Let me start by saying that I'm a beginner programmer that knows very basic C The exact code I'm working on doesn't matter here its just that I've run into a very odd problem (I'm messing around with ASCII graphics)
I want to differentiate between two 'O' characters. I could just use different characters but I want it to look good. I tried using Unicode to differentiate them (since Latin O and Greek Omicron look the same) but it won't work if I send it to someone else (since my output is on command prompt) edit: won't work if I send it to someone since command prompt must be manually configured to allow unicode characters (atleast to my understanding)
I don't know if using structures would work and I want to write this in C and not any other OOP language like python (because I'm practicing C)
So is there any logic I could use to do this?
EDIT: I want to apply different behaviours to both O and there will be multiple O of each type on screen (ik this is what objects do but pls help me with a logic for C)
EDIT 2: Apparently my question is very vague so I'll elaborate
I'm having a 2d array that I'm using as a game screen I want O to come in from each side (top bottom right left), scroll across the screen and exit from the other side
I already came up with the logic to make it work for a single side but the problem comes in when I want to make it work for all sides
My current logic can't differentiate between an O that has to go left and and O that has to go down
Hence why I want to different between two instances of O
(I haven't posted my code since I just need the logic and want to solve the actual code by myself and also it's probably very inefficient or convuluted etc)
tldr: I want to differentiate between "O" and "O"
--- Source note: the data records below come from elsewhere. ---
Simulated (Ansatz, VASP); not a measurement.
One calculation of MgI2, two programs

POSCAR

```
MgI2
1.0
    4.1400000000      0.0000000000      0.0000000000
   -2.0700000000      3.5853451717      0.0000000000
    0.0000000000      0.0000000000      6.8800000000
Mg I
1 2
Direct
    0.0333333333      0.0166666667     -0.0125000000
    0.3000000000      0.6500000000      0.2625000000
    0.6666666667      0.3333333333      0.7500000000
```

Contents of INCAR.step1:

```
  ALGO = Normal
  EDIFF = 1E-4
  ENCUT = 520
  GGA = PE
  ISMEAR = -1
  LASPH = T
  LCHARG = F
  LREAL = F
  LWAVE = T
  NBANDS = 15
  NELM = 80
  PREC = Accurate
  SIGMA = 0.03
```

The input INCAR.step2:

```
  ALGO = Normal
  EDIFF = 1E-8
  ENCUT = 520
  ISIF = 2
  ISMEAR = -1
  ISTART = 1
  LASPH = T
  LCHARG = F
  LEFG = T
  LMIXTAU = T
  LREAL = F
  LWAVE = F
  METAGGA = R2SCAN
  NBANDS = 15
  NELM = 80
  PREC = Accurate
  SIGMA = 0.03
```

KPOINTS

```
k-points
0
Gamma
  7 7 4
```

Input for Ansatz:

My current logic can't differentiate between an O that has to go left and and O that has to go down
Your problem is that you don't differentiate internal representation and external presentation.
You have two distinct objects that move across the screen. They both look like an O character. This doesn't mean your program should store them both as 'O'
, some variation of 'O'
such as the omicron character. The program can store e.g. numbers 1 and 2, or any two different objects that are convenient to work with, and display an O in place of either.